The overall theme of the Swedish participation in the Shanghai Expo 2010 was “The Spirit of Innovation”. The architecture of the pavilion, the exhibition, and the activities hosted by the pavilion during the Expo were all grounded in this theme. With the official keywords sustainability, innovation and communication, this theme aimed to showcase Sweden as a nation of problem solvers, specifically in the sphere of urban environment and the quality of everyday life. According to General Commissioner Annika Rembe, the pavilion showed how Sweden has managed to develop so far, stressing Swedish ways of working, especially cooperation and a faith in creativity. One of the most important symbols for the Swedish pavilion was the cartoon character Pippi Longstocking. According to exhibition designer Carin Lembre, in order to be innovative like Alfred Nobel, you need to be creative like Pippi Longstocking. “The Spirit of Inspiration is created when, like Pippi, you dare to be brave, dare to try new ways of thinking and dare to make mistakes.”

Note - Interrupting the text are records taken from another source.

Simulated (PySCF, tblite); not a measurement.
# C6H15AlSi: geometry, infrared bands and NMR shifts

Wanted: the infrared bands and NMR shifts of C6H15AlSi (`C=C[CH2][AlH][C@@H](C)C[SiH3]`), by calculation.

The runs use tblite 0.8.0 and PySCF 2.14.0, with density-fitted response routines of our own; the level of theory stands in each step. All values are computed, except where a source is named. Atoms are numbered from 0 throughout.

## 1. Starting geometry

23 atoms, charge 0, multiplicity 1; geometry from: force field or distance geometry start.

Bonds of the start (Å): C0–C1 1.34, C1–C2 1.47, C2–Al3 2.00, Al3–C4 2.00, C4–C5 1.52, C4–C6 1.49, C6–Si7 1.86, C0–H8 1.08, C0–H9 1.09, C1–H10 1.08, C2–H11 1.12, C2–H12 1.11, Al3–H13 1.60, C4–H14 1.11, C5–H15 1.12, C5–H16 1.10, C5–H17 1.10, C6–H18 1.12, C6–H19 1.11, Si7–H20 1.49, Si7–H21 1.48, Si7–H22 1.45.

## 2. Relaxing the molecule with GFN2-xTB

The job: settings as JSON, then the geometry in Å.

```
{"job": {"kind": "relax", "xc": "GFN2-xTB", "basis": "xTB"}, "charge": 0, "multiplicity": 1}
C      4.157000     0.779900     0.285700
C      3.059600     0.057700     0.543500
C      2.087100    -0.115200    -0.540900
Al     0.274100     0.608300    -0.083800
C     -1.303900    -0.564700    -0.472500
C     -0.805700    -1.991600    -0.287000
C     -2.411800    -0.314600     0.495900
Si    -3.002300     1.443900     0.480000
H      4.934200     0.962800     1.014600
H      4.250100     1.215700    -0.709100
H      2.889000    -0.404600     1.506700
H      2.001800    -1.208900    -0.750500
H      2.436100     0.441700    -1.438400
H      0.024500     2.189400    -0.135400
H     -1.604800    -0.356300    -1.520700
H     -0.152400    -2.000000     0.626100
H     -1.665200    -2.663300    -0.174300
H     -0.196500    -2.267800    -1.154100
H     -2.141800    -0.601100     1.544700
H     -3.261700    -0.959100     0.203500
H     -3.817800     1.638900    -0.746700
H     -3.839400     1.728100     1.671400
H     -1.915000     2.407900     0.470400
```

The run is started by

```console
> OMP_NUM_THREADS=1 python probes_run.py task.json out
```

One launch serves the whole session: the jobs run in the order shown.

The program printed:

The design of the pavilion was submitted by the Swedish architectural firm Sweco, under the supervision of chief architects Johannes Tüll and Christer Stenmark. It was a three-storey construction made up of four separate cube-like structures connected by elevated walkways. The first and second floors house the public exhibition, while the entire third floor was dedicated to conference areas and related facilities. A small café and a souvenir shop were located on the first floor. One of the most distinguishing design features was the laminated-wood outdoor atrium of the entrance hall, along with the roof-top glass-floor bar situated on top of it. The outside design combines an outer steel shell representing the street network of Stockholm with large panorama photography of Swedish forests on the inward-facing outer wall surfaces. This design was grounded in the concept of a meeting between city, nature and mankind.


The Swedish exhibition was designed by communication and design agencies Springtime, Futurniture and Tengom architects as a walk through five halls of the Swedish pavilion, aimed to introduce the country of Sweden from the perspectives of sustainability and innovation. The entrance of the pavilion, the Swedish Atmosphere Hall, contained images of Swedish people and nature. The second exhibition hall, the Hall of Environmental Challenges, introduced some cases of environmental problems faced by Sweden and the solutions that had already been implemented towards them. The third hall, the Hall of Solutions, showed examples of products to be found in an ecologically sustainable city and a hands-on kitchen that demonstrates the contributions everyone can make to the environment. From this hall, one of the pavilion’s most popular attractions, a giant slide, led down to the Hall of Spirit of Innovation, where fifty Swedish inventions and designs were displayed on pictures. This hall also contains a number of swings that visitors could try, and aimed to deliver the message that true innovation comes from play. The last exhibition hall, the Innovative Society Hall, let visitors interact with machines and also featured the flexible space of the “Innovation Stage”, where activities and competitions were held at regular intervals.

Visitors and activities

By mid-September, the Swedish pavilion had received over two million visitors. Except for the permanent exhibition, for the duration of the World Expo, several activities on sustainability and innovation were organized by the Swedish pavilion, including a SymbioCity forum, discussing the cities of the future, and a children’s literature seminar.